In a previous post, I suggested that Iraq could end its years of bloody conflict by creating a U.S.-style Senate. As the hypothetical map shows, division of Iraq into three “states” similar to those in the U.S. would create a new institution that gives voice to the concerns of the three main ethnic and religious divisions of the country.
As the horrors of the ISIL occupation have shown, life in Iraq without a Senate has led to deep divisions, power vacuums, and easy insurgent conquests of disenfranchised regions. So, how would a Senate (as part of a U.S.-style bicameral legislature) help to solve the problem?
That’s easy. You see, even though majority rule is the mainstay of democracy and a very desirable goal for any country, there are other needs of a population that may not be solved by simple majority rule. The example here is obvious. How can Sunni Arabs or Kurdish citizens of Iraq hope to have their concerns heard in the halls of government? One answer that DOES NOT WORK is simple majority rule. And that’s how Iraq is operating now. No wonder Sunnis and Kurds have grave doubts about their futures. And no wonder ISIL still has much support in the regions it has overrun.

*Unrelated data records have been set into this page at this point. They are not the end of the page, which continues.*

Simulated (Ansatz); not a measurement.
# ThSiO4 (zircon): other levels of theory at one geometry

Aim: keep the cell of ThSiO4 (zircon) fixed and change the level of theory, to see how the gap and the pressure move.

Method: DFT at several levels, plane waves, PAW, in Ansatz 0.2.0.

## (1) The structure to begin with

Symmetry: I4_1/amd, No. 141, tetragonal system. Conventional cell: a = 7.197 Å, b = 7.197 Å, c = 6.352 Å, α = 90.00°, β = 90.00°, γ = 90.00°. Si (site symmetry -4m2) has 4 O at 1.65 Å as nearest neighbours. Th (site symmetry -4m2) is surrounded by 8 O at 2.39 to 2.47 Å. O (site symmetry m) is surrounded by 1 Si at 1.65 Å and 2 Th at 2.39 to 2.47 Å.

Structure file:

The dissatisfaction that allowed ISIL to stage its takeover in the north and west of Iraq will remain, even as ISIL itself is coming to be seen as too extreme a solution for the tastes of the local populations. Nevertheless, the rising tide of Shiite armies from the south will in no way calm the nerves of Sunnis and Kurds who have been oppressed by the Shiite dominated government for years now.
President Obama has called for a “more inclusive” government in Iraq. But he hasn’t spelled out how that can come to be. Hence my effort here. Let me say it again. IRAQ NEEDS A SENATE.
Right now, democratic voting by the people of Iraq always leads to a Shiite dominated Council of Representatives, equivalent to the simple majority politics of the U.S. House of Representatives. And that’s it. There is no legislative body that looks beyond a simple majority vote. And that’s bad. The very essence of Iraq’s current government organization dictates that the majority Shiite population will always get its way on everything. So what else might Iraqis do?
It the map above were used to collect votes from the populations of three U.S.-style “states”, then Shiites would always win in the predominately Shiite region of South Iraq, Sunni Arabs would always win in the predominately Sunni Arab West, and Kurdish candidates would always win in the predominately Kurdish North. How does that help?
In the U.S.’s bicameral legislature, no law can be passed without BOTH legislative bodies approving it. If Iraq had such a system—which it currently does not—then certain problems could be alleviated. Nicest of all, a balance of power between the rival factions could be created. And that balance ought to go a tremendous way toward calming the fears and outrage of those who feel they have no voice in Iraq’s government today. How?
As happens in the U.S., the two houses would broker national power in ways very different from today’s Iraq, and a balance of interests could be struck. For instance if Shiites were to propose Senate legislation that was hated by both Kurds and Sunni Arabs, then their motion would be defeated by Senators from the North and West (as I proposed before, the three states would send an equal number of Senators to the Senate–seven from each “state” in the model I proposed).
One might ask why the Shiites who now rule absolutely through a simple majority in the Council of Representatives, would ever allow the creation of a Senate that could override their will? Well, bear this in mind: the Council of Representatives, in turn, could block any Sunni-Kurd legislation coming from the Senate that it didn’t like.
This may sound like a recipe for stalemate, but will that be the case? Maybe not. Because the two legislative houses would now protect the interests of all three groups, it should be possible to go forward in a spirit of national compromise, enacting legislation that takes everyone’s concerns into consideration. In such an atmosphere of cooperation backed by the ability to block any really repugnant proposals, a new national unity could be forged and a brighter future for all Iraqis could be created.
Still not convinced? Then consider the ISIL insurrection, realize it stems from lack of representation of minorities, and get ready for it to repeat again and again and again and again. Iraq’s 2005 constitution actually calls for a Senate (termed a Council of Union or Federation Council) but no such body has yet been created.
I believe that, deep down, Northern and Western Iraqis want to be part of a stable and fair nation. A Senate would open the door to that possibility and bring all Iraqis lasting peace and prosperity.